And in several years, IBM plans to unveil Blue Gene, the world’s first
supercomputer with the ability to heal itself.

While the company has undertaken this project with the coming IT
administrator shortage in mind, it also recognizes that even if Project
eLiza is successful in its goals, there will be times when an IT worker will
have to service the machines. Therefore, according to Bradicich, the company
is also working on remote management capabilities that will allow workers to
manage the system from a computer or even a PDA.

“Not only are we trying to do it automatically, but the things that cannot
be done automatically, we’re removing the time and place dependencies,”
Bradicich said.

“I think its a vision,” said Jonathan Eunice, an analyst with the Illuminata
Group. “You can’t expect that you’re going to get the full shebang in one
year or three years or even five years. It’s a long-term project. Once you
understand that, I think it’s pretty exciting.”

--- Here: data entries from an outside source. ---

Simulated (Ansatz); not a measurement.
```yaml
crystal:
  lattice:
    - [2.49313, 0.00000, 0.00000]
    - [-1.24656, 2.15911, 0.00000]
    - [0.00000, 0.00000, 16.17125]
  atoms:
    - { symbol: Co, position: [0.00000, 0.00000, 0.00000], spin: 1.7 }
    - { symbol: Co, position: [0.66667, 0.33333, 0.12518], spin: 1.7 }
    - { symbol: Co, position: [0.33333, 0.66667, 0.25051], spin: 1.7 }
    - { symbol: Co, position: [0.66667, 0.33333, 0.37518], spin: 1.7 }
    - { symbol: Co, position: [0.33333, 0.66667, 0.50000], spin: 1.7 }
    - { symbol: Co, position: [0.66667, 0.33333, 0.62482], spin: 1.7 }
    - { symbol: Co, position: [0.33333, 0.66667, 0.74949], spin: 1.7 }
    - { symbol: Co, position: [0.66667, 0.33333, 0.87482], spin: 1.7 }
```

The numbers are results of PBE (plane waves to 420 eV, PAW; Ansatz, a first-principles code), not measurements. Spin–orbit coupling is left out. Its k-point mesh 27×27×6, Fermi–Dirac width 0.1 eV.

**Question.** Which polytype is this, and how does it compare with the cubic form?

Not only is it exciting, but it may very well set a new course, a renewed
focus on quality and reliability, for the entire server industry, according
to Eunice.

“I think you’re going to see widespread imitation of it or widespread
reaction to it,” he said. “(Others in the space) are going to have to step
up too as a result of IBM kind of lighting a fire under the issue.

“It’s not going to be unique. The vision of having no management overhead,
everyone’s got that vision. If a company like IBM starts down this path, you
can be sure that other companies will, one, seek to license it, or two,
imitate it.”

But Eunice also pointed out that while many will seek to do the same things,
IBM will have a significant advantage due to the size of the investment in
the project and the intellectual property it will bring to bear.

“IBM’s back as a top-flight competitor,” he said. “It’s totally changed the
market dynamics. It’s not good news for Compaq, it’s not good news for HP.
It’s really become an IBM versus Sun (Microsystems) show.”